Graduation rates throughout Indianapolis Public Schools (IPS) have been steadily increasing over the last two years, thanks to a myriad of recent programs designed to improve academic rigor and support teachers.
IPS has achieved steady growth in our graduation rate while the state graduation rate has declined slightly over the past three years. In 2020, the percentage of IPS students graduating within four years was 74.8% as compared to the state average of 87.7%. In 2021, the district’s rate rose to 76% while the state’s dropped to 86.7%. In 2022, the IPS rate increased to 80% while the state average fell to 86.6%.
Rodney W. Smith, the district’s director of post-secondary planning, said the improvement is due to the district’s focusing on supporting students to stay on track toward graduation.

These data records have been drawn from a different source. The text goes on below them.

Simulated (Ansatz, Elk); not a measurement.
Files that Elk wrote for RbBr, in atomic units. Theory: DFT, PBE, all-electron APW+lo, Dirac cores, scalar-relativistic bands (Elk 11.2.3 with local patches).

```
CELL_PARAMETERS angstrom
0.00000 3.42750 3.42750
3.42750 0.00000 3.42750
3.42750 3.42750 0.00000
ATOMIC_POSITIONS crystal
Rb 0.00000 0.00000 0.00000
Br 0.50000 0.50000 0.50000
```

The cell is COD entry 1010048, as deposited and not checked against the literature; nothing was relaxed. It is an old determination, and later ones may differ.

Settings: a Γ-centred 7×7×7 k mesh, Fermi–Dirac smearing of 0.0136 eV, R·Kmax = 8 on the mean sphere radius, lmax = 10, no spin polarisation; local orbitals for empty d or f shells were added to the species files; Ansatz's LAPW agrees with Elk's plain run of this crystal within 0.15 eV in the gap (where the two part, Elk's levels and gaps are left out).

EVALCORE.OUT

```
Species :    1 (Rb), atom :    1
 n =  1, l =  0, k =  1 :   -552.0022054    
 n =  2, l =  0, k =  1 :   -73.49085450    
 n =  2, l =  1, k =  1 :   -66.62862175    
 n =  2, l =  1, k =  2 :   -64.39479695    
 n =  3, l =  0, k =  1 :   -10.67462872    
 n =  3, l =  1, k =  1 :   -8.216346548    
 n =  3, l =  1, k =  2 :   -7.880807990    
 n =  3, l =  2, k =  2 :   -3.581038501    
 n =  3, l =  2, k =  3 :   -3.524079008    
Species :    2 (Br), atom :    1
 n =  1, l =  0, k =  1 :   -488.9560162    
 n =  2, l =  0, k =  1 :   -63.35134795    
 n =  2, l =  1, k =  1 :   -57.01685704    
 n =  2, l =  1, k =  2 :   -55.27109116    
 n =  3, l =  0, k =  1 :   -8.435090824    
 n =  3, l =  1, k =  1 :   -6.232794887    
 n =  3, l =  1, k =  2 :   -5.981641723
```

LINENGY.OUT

“Students are monitored through a steady cadence of reports shared with our schools, including freshman and sophomore on-track data along with predictive graduation data,” Smith said. “We are also ramping up rigor using the SAT Suite of Assessments coupled with students’ access to Khan Academy to support their academic and test preparedness. Students are engaging in SAT classroom prompts and SAT boot camps to bolster test scores.”
The district is on path to meet one of the goals set by the IPS Board of School Commissioners, which says that by 2025, the percentage of students graduating within four years will increase from 74.83% to 87% as measured by Indiana Department of Education (IDOE) graduation requirements.
Other positive data for the district include:
- Graduation rates above 80 percent for seven of district’s 10 high schools, including three of the four direct-managed high schools
- Every subgroup achieved a higher graduation rate in 2022 than in 2021.
English language learners have a graduation rate higher than their statewide peers by a margin of over 5 percentage points.
- Graduation rates for black, Hispanic, Asian students are higher or on par with their statewide peers.
- A decline in the use of waivers, dropping from 4.9% in 2021 to 2.7% in 2022. For IPS’ four academy high schools, the waiver rate dropped to 0.91% overall.
- Five of 10 high schools had 100% of students graduate without using a waiver.
According to Smith, the tireless efforts by classroom teachers are contributing to student success.
“IPS teachers work hard to deliver quality instruction and at the same time allow students to make up lost work and/or late work,” Smith said. “It is important for the student to show the learning. Students do not fall into the hopelessness of lost credits and continue to work towards completing coursework for graduation.”